Reputation: 11
I have a double challenge. First, I want to match lines that contain two (or eventually more) specified words within certain distance in whatever order.
Using lookaround I manage to select lines matching two or more words, regardless of the order within they occur. I can also easily add more words to be found in the same line, so it this can also be applied without much effort when more word must occur in order to be selected. The disadvantage is that can't detail the maximal distance between them.
^(?=.*\john)(?=.*\jack).*$
By using the pipe operator I can detail both orders in which the terms may occur as well as the accepted distance between them, but when more words should be matched the code becomes lengthy and errorsensitive.
jack.{0,100}john|john.{0,100}jack
Is there a way to combine the respective advantages of both approaches in one regular expression?
Second, ideally I would like that only 'jack' and 'john' (and are selected in the line but not the whole line. Is there a possibility to do this all at once?
Upvotes: 1
Views: 98
Reputation: 174874
For this case, you have to use the second approach. But it can't be possible with regex alone.. You have to ask for language tools help like paste
in-order to build a regex (given in the second format).

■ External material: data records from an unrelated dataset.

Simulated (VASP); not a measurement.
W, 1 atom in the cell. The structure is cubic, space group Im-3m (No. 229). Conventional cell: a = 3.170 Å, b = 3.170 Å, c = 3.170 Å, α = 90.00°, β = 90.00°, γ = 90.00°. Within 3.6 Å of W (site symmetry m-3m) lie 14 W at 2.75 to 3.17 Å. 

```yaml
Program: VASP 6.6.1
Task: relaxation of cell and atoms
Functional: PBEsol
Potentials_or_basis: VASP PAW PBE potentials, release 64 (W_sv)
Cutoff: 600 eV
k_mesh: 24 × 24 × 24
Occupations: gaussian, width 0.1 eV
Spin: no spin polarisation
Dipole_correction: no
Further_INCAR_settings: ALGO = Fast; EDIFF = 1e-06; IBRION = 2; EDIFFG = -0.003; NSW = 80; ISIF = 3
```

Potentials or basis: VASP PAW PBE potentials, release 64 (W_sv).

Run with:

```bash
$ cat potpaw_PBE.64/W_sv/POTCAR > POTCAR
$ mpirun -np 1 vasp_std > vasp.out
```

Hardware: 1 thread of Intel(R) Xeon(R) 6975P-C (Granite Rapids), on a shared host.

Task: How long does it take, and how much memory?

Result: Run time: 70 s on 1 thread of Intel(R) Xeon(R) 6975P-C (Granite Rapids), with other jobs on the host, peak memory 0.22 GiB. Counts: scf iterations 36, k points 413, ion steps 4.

In python, I would do like below to create a long regex.
>>> def create_reg(lis):
out = []
for i in lis:
out.append(''.join(i) + '|' + ''.join([i[2],i[1], i[0]]))
return '(?:' + '|'.join(out) + ')'
>>> lst = [('john', '{0,100}', 'jack'), ('foo', '{0,100}', 'bar')]
>>> create_reg(lst)
'(?:john{0,100}jack|jack{0,100}john|foo{0,100}bar|bar{0,100}foo)'
>>>
Upvotes: 1